Mine used to use Hoopla, which allowed 10 free ebooks, audiobooks, or movies per month. Then it started to get expensive for the library, because more people started subscribing. After a year, the monthly maximum had decreased to 2 items per month. Earlier this year, they stopped using the service.
“Rarely have I seen city or county meetings discuss “Number of cars with a ‘Friends of the Library’ bumper sticker on it” as a metric for funding.”
As a matter of funding? No, of course not. But it’s perception. Trust me, perception is huge.
I’ve never worked at a library, so I don’t know the full details, but I’m guessing that each digital copy of a book that a library has to “loan” is one they actually had to purchase.
So yeah, artificial scarcity, and publishers/authors wanting to get paid means a limit on available “copies” of something that could be so easily copied.

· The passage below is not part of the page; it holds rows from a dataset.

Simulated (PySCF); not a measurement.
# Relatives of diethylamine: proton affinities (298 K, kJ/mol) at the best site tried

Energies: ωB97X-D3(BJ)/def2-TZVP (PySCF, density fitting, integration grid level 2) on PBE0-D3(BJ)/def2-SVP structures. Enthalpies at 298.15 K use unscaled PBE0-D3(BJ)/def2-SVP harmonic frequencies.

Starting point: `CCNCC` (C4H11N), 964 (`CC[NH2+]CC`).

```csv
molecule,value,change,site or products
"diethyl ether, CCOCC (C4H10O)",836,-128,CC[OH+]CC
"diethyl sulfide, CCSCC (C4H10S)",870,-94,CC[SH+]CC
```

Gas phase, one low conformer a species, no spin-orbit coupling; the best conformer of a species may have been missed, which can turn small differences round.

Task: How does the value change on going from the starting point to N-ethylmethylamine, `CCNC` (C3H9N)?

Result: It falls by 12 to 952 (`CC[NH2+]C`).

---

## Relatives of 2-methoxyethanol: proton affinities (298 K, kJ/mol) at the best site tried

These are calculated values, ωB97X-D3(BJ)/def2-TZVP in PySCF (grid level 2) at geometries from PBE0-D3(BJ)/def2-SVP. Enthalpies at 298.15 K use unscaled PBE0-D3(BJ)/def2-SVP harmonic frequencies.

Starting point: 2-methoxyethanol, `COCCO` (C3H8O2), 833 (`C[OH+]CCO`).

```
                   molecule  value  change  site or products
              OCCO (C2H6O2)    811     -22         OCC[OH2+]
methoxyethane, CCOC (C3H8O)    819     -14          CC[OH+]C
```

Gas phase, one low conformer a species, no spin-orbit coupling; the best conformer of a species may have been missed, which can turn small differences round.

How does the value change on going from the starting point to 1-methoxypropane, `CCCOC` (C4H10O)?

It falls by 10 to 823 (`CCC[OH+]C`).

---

What gets me is the way that ebooks tend to cost as much as physical copies of the books. The production and distribution of ebooks is far easier than the path a physical book need to take to end up on a shelf.
I tell myself a story that the publishing companies are using the money they make on ebooks to defray the cost of print books so that print books are still available, but I think that’s likely a lie. I bet the real reason is, “Because we can.”
Very few things are priced based on what they actually cost to produce. Digital media costs what it does because that’s what enough people are willing to pay for it.
I recently bought a book on Amazon when I couldn’t get it immediately from a library so there’s one data point. I agree it’s arbitrary but I get why it has to be so.
I do that, when I just can not wait. Third book in a series I’m loving was $2.99 rather than 14 weeks to wait.
What’s really going to get you is that library licenses for digital books are considerable more expensive than physical books/civilian ebooks and typically expire after a predetermined period of time or a certain number of loans.
A book released this week, My Lovely Wife by Samantha Downing is $55 for an ebook that expires after two years. The hardcover? $17.10. Civilian ebook? $12.99. The license for Tiamat’s Wrath by James S.A. Corey never expires but costs $90. The hardcover? $19.49. Civilian ebook? $14.99.
These kinds of prices severely limits the number of ebooks libraries can buy which is one of the reasons why holds lists are often so long.
I’d like to see publishers offer a hybrid license with a pay-per-use model for the first few months for new releases, followed by one-copy-one-user model after demand has died down. That would allow libraries to meet the demand for new, hot books, and I suspect publishers would make more in the long run.
Not saying you should use it for such, but Hoopla’s comics reader is quite good. (Although I’m not familiar with many competing systems to compare, admittedly.)
One thing I do wish Overdrive/Libby did better (or even at all) is automatically search across all the library networks you have access to. It can be a pain (especially on mobile) to repeat the same search over and over, particularly when you’ve turned on a number of filters.
Fun fact about Libby is that you can of course add more library cards into it. As some libraries out there are now allowing online ecard applications, this ostensibly expands the possibilities for what you can access through this service.
You’re right. That gets me. Boy, capitalism sure works.
I use Overdrive. I think it’s fabulous. I live in Greece at the moment but I still have my Finnish library card and borrow e-books from the Finnish library catalog. It’s so good having easy access to books. I’ve read a bunch of random sci-fi in the last year since I usually don’t want to wait for the popular titles on hold.